So, the expense ratio is the most important aspect to track when investing in mutual funds.
That’s why ETFs are always better than mutual funds; they have a 0.1% expense ratio and are better any day than mutual funds.
There will be people who argue that returns from mutual funds are better than ETFs, but there is a catch to it. Like, what used to happen is mutual funds had the power to invest outside the recommended zone.
So, what had happened is large-cap funds had to invest 70% in large-cap and 30% they can do in small and mid-cap. Then, since they had 30% exposure to a category which gave better returns, the overall returns used to be better.
Now what has happened is that SEBI has said that if you are a fund in a specific category, you have to invest only in that category. So, the returns from mutual funds currently are at par with ETFs.
Moderator: Moving on to our next question, we would like to know the ideal asset allocation for beginners? How do you look at asset allocation?
Shabbir: So, I am not a financial advisor. I am more into equity investing, and I don’t consider asset allocation. In my opinion, asset allocation is for losers. This is how it works for me. I have a gold investment for my wife. It’s something that we use.
As for debt, I Believe I am too young to consider debt. I am fine losing my capital rather than getting 8% on it. So, I purely invest in equities and don’t invest in real estate. The only real estate investment I have is my home.
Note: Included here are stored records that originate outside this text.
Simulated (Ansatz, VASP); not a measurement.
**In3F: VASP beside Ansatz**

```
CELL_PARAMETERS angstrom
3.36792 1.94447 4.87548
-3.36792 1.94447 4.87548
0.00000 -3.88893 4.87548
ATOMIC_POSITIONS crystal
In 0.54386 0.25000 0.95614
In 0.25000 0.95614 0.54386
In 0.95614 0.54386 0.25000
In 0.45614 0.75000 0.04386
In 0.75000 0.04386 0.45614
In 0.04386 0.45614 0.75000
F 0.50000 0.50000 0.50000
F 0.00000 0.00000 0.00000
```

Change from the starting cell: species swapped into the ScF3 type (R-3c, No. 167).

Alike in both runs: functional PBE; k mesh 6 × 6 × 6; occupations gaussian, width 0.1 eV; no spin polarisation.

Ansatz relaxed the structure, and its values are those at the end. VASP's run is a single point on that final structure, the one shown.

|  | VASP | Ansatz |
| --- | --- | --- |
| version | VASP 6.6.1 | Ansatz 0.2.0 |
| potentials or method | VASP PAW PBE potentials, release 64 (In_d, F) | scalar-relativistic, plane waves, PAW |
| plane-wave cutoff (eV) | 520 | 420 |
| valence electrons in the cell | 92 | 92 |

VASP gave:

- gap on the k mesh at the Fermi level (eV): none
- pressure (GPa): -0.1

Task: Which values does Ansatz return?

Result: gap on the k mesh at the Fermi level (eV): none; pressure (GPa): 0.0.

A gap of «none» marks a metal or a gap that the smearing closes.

I don’t invest in gold bonds, sovereign bonds or anything related to gold. So, I am more into equity, and it may be good or bad, but since I know what I am doing, I am okay with it.
Moderator: Understood, Sir. So, I think this is the best advice in this entire Podcast. We see that financial professionals learn that, in theory, asset allocation has immense importance but coming into the practical world, most of us have seen people with the highest exposure to fewer stocks are the ones who reap the largest benefit from the market. I think that stands true for you as well, and people with exposure to other asset classes for actual use cases are the ones who are weighing heavily on equities and winning in the long term. Am I right, Sir?
Shabbir: Yes, let me give an example of why asset allocation is for losers.
Let’s say you have an asset allocation of 50:50.
Just an example. This is into equity and gold. The book teaches us that once equity goes higher, you invest more into gold. So let’s say equity went up to 60%, and now you sell off equity to rebalance the portfolio. This is what a financial advisor will teach you, but this is like selling what is working and investing that amount into something that is not working. That’s never intelligent, and I can’t swallow it, so I don’t do it.
Moderator: Speaking of investments, what are your sector priorities?
Shabbir: I don’t have any sector priorities either. I want businesses which can generate lots and lots of cash.
I do avoid certain businesses, though.
So, let me help you understand. Some sectors require a lot of cash to do business, and others require cash initially but do not require much cash for an extended period.
Suppose you put up a steel plant. It will require a lot of cash. I like businesses where the capex is low so that faster capacity addition can be done and more cash can be generated.
That doesn’t mean I don’t like commodity businesses. Companies like Shree cement have proven that their cash flow is robust, and the behaviour is not similar to that of a typical commodity business. It is not only about what the companies do and which sectors they belong to but what matters is how efficiently they are doing business.
Moderator: Understood. Coming to equities, we saw your article about the P/E ratio and why it is not a good valuation indicator. Could you share why you think so and what, according to you, would be the right approach in valuing a company?
Shabbir: I have a book, The Right Stock at the Right Price and the Right Time. Right stock is the one which you understand well. The right price is an important part of the equation.
Let’s say you are focused on the P/E ratio. Let me ask who are you and me to decide that Asian paints should trade at 60x P/E and Daawat Foods should trade at less than 10X P/E?
So P/E ratio is nothing but a peer-to-peer comparison. Now, I can’t compare apples with oranges.
We can only compare two apples.
Similarly, the P/E ratio can only be used for comparing similar companies, but when the company is unique, there is no peer, and the ratio becomes useless.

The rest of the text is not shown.